25th Sunday – Year A

Mass Readings

Reading 1 – Isaiah 55:6-9
Psalm – Psalm 145:2-18
Reading 2 – Philippians 2:20-27
Gospel – Matthew 20:1-16

Homilies

The Privilege of the Mission by Bishop Barron

  • One of the parables that bug us most. And therefore one of the parables we need to dig into the most.
  • Story: Suppose a beautiful home caught fire. 2 sons caught fire. Battle fire. 3rd brother was working elsewhere and joins in battle to save house. 4th brother called. Flies home. 5 hours later. Firefighters involved and all that. Fire controlled. House saved. All brothers overjoyed that family home saved. Can you imagine one of the younger brothers getting raged at the older brother?? No, it would be ludicrous.
  • Point = mission has a way of concentrating the mind & focusing our attention on what matters. When you’re in the heat of the battle (pun intended) – all trivialities fall to the wayside. Who cares about who gets credit. The fire matters. In fact, the younger brothers should consider it an absolute privilege that they could save the house. The mission has a way to focus the mind.
  • The devil. The enemy of the human race. Loves this game. Distraction from what really matters.
  • How much time do you spend on spiritual trivia? Wasting on fussing about things that don’t matter at all… Who gets more credit?
  • Rather, we have a stunning privilege to contribute to the mission of the kingdom of God. Go back to parable now. What a tremendous opportunity we have been given. The privilege to work 8 hours for this great good.
  • The house is on fire! Don’t let the enemy distract you from what matters – the privilege of working in the Lord’s vineyard.

Commentaries

Light of the World by Hans Urs von Balthasar

  • In the parable of the workers in the vineyard, it is important to pay attention to the point being made: that, out of his sovereign generosity, God very well can and constantly does exceed the bounds of distributive justice (128).
  • The first reading expresses in drastic language the way in which God’s thoughts surpass human conceptions of what is right and proper: God’s ways exceed human thinking to the same degree as heaven surpasses the earth. Divine thinking and doing are labeled mercy and forgiveness, yet, as grace, they contain in themselves a demand for conversion, a demand that is entirely just when viewed from the perspective of grace (129).
  • In the second reading, Paul gives us remarkable confirmation of the assertions we have just made… Paul lets God choose what is better for him… carrying out the will of God (129).

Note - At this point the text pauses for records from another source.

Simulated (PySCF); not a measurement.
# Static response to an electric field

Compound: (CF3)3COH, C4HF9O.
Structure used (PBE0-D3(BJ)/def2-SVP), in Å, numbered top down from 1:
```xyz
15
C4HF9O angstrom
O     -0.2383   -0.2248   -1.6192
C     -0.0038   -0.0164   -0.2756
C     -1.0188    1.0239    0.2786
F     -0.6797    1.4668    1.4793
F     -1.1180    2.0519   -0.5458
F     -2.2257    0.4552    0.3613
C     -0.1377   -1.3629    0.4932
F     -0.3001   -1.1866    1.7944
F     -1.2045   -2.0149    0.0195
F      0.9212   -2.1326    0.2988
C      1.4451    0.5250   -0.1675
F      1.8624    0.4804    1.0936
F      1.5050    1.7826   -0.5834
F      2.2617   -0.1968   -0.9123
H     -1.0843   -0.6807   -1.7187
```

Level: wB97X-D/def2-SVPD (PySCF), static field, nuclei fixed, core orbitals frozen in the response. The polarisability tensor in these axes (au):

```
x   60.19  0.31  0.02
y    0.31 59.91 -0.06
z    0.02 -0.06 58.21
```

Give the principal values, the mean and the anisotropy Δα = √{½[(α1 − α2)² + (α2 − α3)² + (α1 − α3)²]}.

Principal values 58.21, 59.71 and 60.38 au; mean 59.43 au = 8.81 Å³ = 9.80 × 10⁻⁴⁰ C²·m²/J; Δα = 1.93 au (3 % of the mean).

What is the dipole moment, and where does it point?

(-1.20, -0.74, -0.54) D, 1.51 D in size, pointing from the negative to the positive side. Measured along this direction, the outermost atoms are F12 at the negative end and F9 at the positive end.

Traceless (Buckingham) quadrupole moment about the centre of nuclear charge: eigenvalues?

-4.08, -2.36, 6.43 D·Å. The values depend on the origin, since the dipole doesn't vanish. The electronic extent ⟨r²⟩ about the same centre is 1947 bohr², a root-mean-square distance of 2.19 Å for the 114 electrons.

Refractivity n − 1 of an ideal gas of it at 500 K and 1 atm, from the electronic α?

Brant Pitre – The Parable of the Workers in the Vineyard

  • Last guys – worked 1 hour in the cool of the evening.
  • First guys – worked 12 hours in the heat of the day, in “the scorching heat.” They see the last guys paid first – 1 denarius. Therefore, should they get 12 denarii now?
  • Vineyard owner – seems unjust, crazy, unfair.
  • 1st point – they already agreed on the daily rate. So not unfair based on that.
  • 2nd point – The owner of the vineyard is not being unjust because it’s his money.
  • 3rd point – watch out for spiritual envy –
  • Jesus’ key point – “so the last will be first, and the first last” – in essence, the kingdom of God turns everything upside down because God’s ways are not our ways. God is radically generous.
  • OT reading = clue to Jesus’ message today. Isaiah is talking about the ways of God’s mercy, forgiveness, steadfast love.
  • Responsorial psalm backs this up. Radical generosity and love.
  • Parable all about God’s radical mercy – that is the good news of Christianity.